On Monday when I shared my mango lime muffins, I mentioned that I served it with pineapple jam. I received a few requests for the recipe, so I whipped up a fresh batch just for you. My grandma used to make pineapple jam for my mum. As a kid, my mum was the pickiest of eaters. It was almost impossible for my poor grandmother to keep her oldest daughter fed. The few things mum wouldn’t cringe at were pickles, ginger ale, bread, and sweets. Maybe that’s why grandma Crain made such great bread and desserts.
I was the polar opposite of my mum growing up. She had no problem feeding me as I’d eat just about anything. Maybe picky eating skips a generation, but I really hope it will skip two. If I ever had a child that refused to eat anything but pickles, I think I’d pull my hair out. Although who knows, maybe it would introduce me to the canning business.
Mum is now a lot more adventurous with food and I like to take some credit for that. I’m always suggesting new things to try, and I’ll take her to an ethnic restaurant any chance I get. Most of the time she is pleasantly surprised with the new foods she tries.
This Sunday is mother’s day and I wanted to share a recipe that I know mum would enjoy. If I was home to celebrate with her, I’d treat her to breakfast in bed with this pineapple jam spread over fresh bread and a tall glass of gingerale. Maybe a pickle or two for good measure.
I’m so thankful to have such an awesome mother. She has always been incredibly kind and loving. I honestly couldn’t have asked for a better woman to be my support system. She is my best friend and always will be.
I would like to wish a happy mother’s day to all the incredible women in my life. Happy mother’s day mum, gran, and Caye. You all inspire me so much. I hope you have a great weekend!
Pineapple Quince Jam
- 1 ¼ cup fresh pineapple, grated
- 1 cup fresh quince, grated
- 1 ¼ cup water
- juice from one lemon
- ¼ tsp. lemon zest
- 2 cups sugar
Peel pineapple and grate the flesh with a cheese grater. Grate the quince (including the peel) with a cheese grater and set aside.

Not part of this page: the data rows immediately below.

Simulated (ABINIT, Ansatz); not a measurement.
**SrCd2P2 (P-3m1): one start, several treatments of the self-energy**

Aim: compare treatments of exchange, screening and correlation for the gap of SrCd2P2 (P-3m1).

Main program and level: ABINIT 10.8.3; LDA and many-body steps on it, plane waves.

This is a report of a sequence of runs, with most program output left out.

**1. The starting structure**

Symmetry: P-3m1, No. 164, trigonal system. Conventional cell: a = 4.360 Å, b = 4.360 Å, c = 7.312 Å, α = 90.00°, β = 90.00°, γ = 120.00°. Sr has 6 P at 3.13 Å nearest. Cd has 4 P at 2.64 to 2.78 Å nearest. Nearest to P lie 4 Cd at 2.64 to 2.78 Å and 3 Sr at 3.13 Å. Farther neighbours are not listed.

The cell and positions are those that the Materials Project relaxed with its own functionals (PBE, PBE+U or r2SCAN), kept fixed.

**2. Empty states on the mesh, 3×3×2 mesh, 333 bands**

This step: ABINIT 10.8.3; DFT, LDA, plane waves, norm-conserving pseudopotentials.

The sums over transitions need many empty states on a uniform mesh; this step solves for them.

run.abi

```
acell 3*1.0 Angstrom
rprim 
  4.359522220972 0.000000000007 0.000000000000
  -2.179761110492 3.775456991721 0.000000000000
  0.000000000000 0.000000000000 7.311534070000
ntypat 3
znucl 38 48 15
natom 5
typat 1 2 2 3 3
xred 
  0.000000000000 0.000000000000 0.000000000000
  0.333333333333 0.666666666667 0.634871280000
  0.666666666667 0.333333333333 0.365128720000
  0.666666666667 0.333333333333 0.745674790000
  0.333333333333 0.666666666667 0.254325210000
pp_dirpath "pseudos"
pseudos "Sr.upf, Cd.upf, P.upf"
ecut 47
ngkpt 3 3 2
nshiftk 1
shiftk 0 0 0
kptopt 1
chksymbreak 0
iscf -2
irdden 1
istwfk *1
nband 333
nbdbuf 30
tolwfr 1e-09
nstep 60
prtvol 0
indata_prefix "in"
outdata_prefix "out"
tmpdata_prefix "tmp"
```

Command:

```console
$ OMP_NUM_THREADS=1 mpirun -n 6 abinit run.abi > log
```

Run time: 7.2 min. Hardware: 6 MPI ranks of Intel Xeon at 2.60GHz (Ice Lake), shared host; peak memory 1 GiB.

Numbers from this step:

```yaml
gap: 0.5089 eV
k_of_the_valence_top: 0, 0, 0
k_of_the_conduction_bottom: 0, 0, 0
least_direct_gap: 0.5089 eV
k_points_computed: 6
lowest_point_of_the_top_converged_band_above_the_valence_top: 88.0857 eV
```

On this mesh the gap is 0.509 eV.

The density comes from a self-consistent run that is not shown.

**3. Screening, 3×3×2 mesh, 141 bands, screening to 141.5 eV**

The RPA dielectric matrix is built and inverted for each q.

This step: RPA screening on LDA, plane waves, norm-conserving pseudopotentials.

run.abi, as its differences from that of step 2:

Place the grated pineapple in a medium saucepan with 1 ¼ cup water. Bring to a slow boil over medium low heat. Simmer for 25 minutes.
Add grated quince and simmer for an additional 10 minutes until the flesh becomes pink.
Pour the sugar, lemon juice and lime zest into the saucepan and continue to cook on medium low for 35-50 minutes stirring occasionally.
Place the jam in a disinfected mason jar and store for up to three months.
*To disinfect a mason jar wash and dry with hot water. Preheat oven to 200 and place the jars in the oven for 10 minutes. Pour boiling water of the jar lids and soak for 10 minutes. Dry thoroughly.